Collaborative filtering in dating : a NLP-based user embedding approach inspired from Tinder's TinVec.
or in simpler terms: "Predicting who a dating app user will like or pass based on the dating preferences of the whole users community"
In this MLconf SF 2017 presentation (Sideshare), Dr. Steve Liu, Chief Scientist at Tinder, exposes an innovative approach to represent dating profiles and make recommendation based on users swiping behavior.
In short, the idea is that (subjectively) similar users will often be liked by raters with similar tastes: rated users hence ofen appear in a common context. If we could create vectorial representations of users that could express these common context, we would have a synthetic, profile-agnostic representation of users that would be useful to make profile recommendations.

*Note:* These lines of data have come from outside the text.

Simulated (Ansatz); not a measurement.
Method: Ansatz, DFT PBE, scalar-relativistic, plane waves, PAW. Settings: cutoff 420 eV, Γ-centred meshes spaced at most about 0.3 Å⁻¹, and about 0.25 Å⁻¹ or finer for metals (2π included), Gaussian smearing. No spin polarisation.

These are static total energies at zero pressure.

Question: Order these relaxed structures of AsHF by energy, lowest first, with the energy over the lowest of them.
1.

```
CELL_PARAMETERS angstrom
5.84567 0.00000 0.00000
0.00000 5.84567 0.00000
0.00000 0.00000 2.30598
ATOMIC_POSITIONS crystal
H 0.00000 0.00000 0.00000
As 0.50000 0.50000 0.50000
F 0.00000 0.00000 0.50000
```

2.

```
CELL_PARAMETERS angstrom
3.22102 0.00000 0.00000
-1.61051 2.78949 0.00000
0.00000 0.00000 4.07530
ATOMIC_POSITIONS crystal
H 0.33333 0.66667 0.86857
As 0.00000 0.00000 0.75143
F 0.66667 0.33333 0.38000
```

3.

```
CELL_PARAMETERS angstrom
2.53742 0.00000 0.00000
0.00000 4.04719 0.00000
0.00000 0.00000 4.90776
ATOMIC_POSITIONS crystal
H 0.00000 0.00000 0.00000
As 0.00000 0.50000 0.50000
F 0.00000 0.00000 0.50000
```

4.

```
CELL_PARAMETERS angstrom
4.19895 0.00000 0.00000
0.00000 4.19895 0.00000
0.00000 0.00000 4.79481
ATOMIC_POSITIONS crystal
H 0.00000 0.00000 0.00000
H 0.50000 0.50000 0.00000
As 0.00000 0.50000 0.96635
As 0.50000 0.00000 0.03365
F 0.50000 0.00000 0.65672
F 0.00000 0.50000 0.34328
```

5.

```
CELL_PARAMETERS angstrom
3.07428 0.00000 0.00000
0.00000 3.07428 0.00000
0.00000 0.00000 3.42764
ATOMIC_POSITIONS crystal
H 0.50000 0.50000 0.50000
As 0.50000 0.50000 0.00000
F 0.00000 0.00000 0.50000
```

Fortunaly, there is a class of NLP algorithms designed to do just that! Models like Word2Vec, given a corpus of sentences, learn to represent words that appear in similar verbal contexts. If we consider the ids of users that were co-liked by a specific rater as a sentence, Word2Vec will learn to give a close embeddings to users that are often liked simultaneously with the same other users.
This approach as the merit of relying on actual swiping behavior shown by users, which may capture subconscious patterns of choice. It does so without explicit consideration for the users profiles and is hence privacy-preserving by design.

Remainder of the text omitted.